Call me sentimental, but I really wanted my son to experience senior prom. It was such a memory for me and seemed like a rite of passage not to be missed. One final hurrah with friends before you head off into young adulthood. So I was disappointed when he initially said, “No, I’m not going to that!” About two weeks later he casually asked my husband and me what the rules were for prom night. Trying not to act too excited that he had actually decided to go, I laid out our expectations.
- As long as we know where you are, you don’t have a curfew. (There were plans to have a big bonfire at someone’s house after leaving prom.)
- Call us if you have been drinking and we will pick you up, no questions asked.
These certainly weren’t the rules when I was growing up and I wonder if that is partly because of my generation, but maybe it was more because I was a young woman. I know that as a young man, my grandfather gave my father the same guidelines about drinking that I gave my son. The expectations for me were much more strict. 11:00 p.m. curfew–no drinking, definitely no after-party.
I suspect that there was a desire to protect me, like I was incapable for standing up for myself or somehow would be taken advantage of by my date. Funny, but the last thing I said to my son before he left for prom was that he was responsible for making sure his date was comfortable and felt safe. I told him that it didn’t matter if the rest of the group was having fun, staying out late or partying, if her rules were different than his, he had to follow those rules.
Upon reflection, I realize I didn’t say these things because I felt like his date couldn’t take care of herself. I can’t imagine my son going out with anyone who wasn’t strong and intelligent. I said these things because it is important to me that my son knows that when we are in relationship with another person, we have a responsibility to ensure they are taken care of, that they feel safe and heard. That is marriage, that is family, that is dating, that is friendship, that is our church.
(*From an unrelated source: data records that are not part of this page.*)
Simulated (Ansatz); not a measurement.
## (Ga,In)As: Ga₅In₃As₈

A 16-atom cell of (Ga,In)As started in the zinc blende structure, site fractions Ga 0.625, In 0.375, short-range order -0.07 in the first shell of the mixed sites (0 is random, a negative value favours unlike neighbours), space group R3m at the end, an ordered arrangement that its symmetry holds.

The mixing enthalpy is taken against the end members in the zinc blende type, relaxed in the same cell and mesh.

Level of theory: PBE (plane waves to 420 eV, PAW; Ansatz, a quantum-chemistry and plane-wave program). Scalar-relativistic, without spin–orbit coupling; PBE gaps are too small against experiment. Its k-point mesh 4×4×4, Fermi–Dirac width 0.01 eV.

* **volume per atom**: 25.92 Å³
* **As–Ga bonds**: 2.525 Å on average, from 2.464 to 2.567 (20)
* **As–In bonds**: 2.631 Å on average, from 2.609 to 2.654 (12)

The connections we make with other human beings are sacred. Connections should be nurtured and respected. Wouldn’t it be wonderful if every connection we made with another person was rooted in the sacred act of tending to the needs of the other person? If we could approach each new encounter with curiosity and openness, rather than fear? If we set about the task of building connections in order to really understand and honor the other person, not view their experience through our own lens?
Our world has enough people pushing their ideas on others, expecting them to fall in line and shaming them when they don’t. It isn’t always an easy task to let go of our own agendas in our relationships, old or new. (A point I made above as I secretly wished for my son to attend prom.) As I create connections in my new home, I hope I remember to listen more than I talk, to be curious and open, and to remember the sacred responsibility of being in relationship with another human being. Maybe it can be my new ministry!